Appellant took a circuitous and unnecessarily difficult route, and appeared to be wandering, before he reached the house under construction. However, once he rode by the house, he looked at it and looked up. Appellant passed the house, then returned to it. Smyth then thought the black case contained construction tools. He knew that tools were frequently stolen during construction site burglaries and sold at other construction sites. These facts supported an inference that, when riding around, appellant was looking for an opportunity to sell the items he was carrying. Appellant later came downstairs without the black case, permitting the inference he left it due to consciousness of guilt. Based on all of the above facts, including appellant’s Vehicle Code violation, we conclude Smyth lawfully detained appellant. (Cf. People v. Souza, supra, 9 Cal.4th at p. 231; People v. Valencia, supra, 20 Cal.App.4th at pp. 915-916; People v. Johnson, supra, 231 Cal.App.3d at pp. 10-11.)

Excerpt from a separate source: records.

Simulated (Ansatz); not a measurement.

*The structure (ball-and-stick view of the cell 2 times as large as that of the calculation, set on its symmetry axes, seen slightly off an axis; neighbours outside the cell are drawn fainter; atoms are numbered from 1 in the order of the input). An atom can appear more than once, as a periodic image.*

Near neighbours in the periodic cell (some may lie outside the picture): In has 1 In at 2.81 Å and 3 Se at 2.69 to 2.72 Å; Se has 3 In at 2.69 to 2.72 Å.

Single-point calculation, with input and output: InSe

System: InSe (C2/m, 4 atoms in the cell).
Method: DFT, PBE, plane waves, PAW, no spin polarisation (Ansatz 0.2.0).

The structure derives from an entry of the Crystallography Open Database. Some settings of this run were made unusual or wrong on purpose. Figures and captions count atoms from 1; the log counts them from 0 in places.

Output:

(2) None of Appellant’s Arguments Demonstrate the Trial Court Erred by Denying the Suppression Motion.
Appellant makes a number of arguments in support of his claim that the trial court erred by denying his suppression motion. We address them below.
Appellant asserts the People did not claim below that (1) Smyth stopped appellant because he was riding the wrong way on a one-way street or (2) Smyth lawfully could have detained appellant for that reason. He also asserts the trial court did not consider those issues. The record reflects otherwise. As mentioned, appellant’s traffic violation provided Smyth an objectively reasonable basis to detain appellant; therefore, whether Smyth subjectively relied on that basis to detain appellant was irrelevant. The People argued during the hearing on the suppression motion that Smyth had reason to stop appellant due to the traffic violation, this provided another reason for the officers to do what they did, and even if Smyth stopped appellant for that reason and the stop was pretextual, investigation of the traffic violation would have been proper. We presume the trial court considered these issues since, after hearing argument, the court stated, inter alia, “having heard the testimony from Officer Smyth, I’m satisfied from all of the evidence that there was sufficient cause to detain defendant.”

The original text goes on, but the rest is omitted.